Clove Lakes Park

Clove Lakes Park

This text is part of Parks’ Historical Signs Project and can be found posted within the park.

Clove Lakes Park derives its name from the Dutch word “kloven,” meaning cleft. The particular cleft is the valley and brook between Emerson and Grymes Hills. This valley was deepened by the glacier 20,000 years ago. The brook which ran through the valley originated in Clove Swamp and ran to the Kill Van Kull. The damming of this brook over the years created the different lakes and ponds in the area.

In pre-colonial and colonial days, Native Americans used a path adjacent to the stream as a route to the Kull. By 1683 Governor Thomas Dongan owned many acres in the northern section of Staten Island where he hunted bears. He built several dams across Clove Brook, and the resulting water pressure was used by local mills to grind grain and saw wood. After Dongan returned to England he left his property to his sons, one of whom continued to sell off land to pay for his heavy alcohol habit. A subsequent owner, Abraham Britton, built a dam and a grist mill at the east end of Britton’s Pond in 1825. The body of water created by the dam was called Clove Lake.

In 1863 Erastus Brooks, the newspaper publisher, established a large estate and residence in West Brighton at the corner of what is now Forest Avenue and Clove Road. He built a dam which created Brooks Pond. The Staten Island Water Company, one of the local companies supplying water in the 19th and early 20th centuries, bought the rights to use the water from this dam. The two other ponds created by different dams were Martling’s and Schoenian’s. Martling’s Pond was the site of an ice house in the mid-19th century; Schoenian’s Pond is no longer in existence.
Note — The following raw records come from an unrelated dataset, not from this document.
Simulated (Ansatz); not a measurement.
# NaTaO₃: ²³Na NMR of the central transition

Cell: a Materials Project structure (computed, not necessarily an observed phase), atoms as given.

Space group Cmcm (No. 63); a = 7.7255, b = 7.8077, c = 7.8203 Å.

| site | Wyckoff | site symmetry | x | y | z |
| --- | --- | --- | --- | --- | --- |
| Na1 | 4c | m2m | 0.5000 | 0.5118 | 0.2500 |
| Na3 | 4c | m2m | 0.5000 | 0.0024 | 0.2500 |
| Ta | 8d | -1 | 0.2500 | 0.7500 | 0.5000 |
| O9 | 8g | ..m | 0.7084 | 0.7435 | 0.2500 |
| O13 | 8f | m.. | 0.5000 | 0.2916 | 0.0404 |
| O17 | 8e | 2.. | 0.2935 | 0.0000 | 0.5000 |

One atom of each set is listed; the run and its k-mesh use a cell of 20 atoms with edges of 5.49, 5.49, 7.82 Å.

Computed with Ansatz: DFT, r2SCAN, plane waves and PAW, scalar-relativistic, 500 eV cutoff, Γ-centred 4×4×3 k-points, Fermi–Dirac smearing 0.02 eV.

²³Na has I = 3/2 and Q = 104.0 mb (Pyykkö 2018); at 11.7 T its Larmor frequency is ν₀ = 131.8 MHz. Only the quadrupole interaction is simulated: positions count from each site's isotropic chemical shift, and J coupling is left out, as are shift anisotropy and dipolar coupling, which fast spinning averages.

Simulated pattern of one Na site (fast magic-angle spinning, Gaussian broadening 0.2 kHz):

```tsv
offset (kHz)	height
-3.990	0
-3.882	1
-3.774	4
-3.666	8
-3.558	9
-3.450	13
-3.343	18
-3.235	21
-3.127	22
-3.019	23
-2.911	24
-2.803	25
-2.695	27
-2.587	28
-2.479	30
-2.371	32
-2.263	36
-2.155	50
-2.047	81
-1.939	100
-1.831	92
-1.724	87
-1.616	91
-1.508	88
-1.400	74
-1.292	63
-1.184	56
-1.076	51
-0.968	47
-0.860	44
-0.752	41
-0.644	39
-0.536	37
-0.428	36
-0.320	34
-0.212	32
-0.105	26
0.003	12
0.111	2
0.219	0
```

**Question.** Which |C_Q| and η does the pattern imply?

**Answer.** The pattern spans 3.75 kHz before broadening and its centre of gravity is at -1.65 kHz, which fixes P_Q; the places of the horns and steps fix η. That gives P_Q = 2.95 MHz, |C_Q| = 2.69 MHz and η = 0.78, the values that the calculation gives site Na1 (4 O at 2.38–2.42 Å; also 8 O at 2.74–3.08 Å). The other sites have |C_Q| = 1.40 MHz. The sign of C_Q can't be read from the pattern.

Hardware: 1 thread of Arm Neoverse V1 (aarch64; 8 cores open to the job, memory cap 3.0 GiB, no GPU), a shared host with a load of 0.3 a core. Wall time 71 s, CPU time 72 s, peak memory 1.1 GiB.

Staten Islanders considered making this area a park as early as 1897, one year before the consolidation of New York City. By that time the grist mill had burned down, and the ice house had suffered numerous fires. The dams dividing the three lakes were unsafe and were washed out several times. Leading Islanders William T. Davis, Charles Leng, and Frederick Law Olmsted spoke out for the need to preserve this area’s natural beauty. In 1921 and 1923 the land around and including Crystal Lake and Brooks Dam was acquired as a city park. Major construction in Clove Lakes Park did not get underway until the early 1930s.

The northwest section of the park is home to Staten Island’s largest living thing, a tulip tree. One hundred and seven feet tall and at least three hundred years old, this tree survived the extensive logging and clearing which occurred when the settlers came. Tulip Trees are known for their straight trunks from which Native Americans carved canoes. Adjacent to the athletic fields is a one-story building that was built in the early 1930s to provide restrooms and other facilities. Constructed of native fieldstone, the “Field House” was designed by O.A. Madsen and renovated by Aymar Embury II. In 1989 the building was named “Stonehenge” for the mysterious megaliths in Wiltshire, England. The Staten Island War Memorial Skating Rink opened in the southeast part of the park on Thanksgiving Day in 1987.

Also of interest in Clove Lakes Park are the outcroppings of serpentine rock at the crest of the hills. The spine of Staten Island is a broad ridge of serpentine, which was formed during the Ordovician period (435-500 million years ago) when heat and pressure altered rocks rich in magnesium and iron. Ash green in color, serpentine is named after the patterns in the rock that resemble snake skin. Its mineral composition includes fibrous chrysotile (known commercially as asbestos), talc, oluvine (green lava grains) as well as ferromagnesia, a mineral containing magnesium and iron.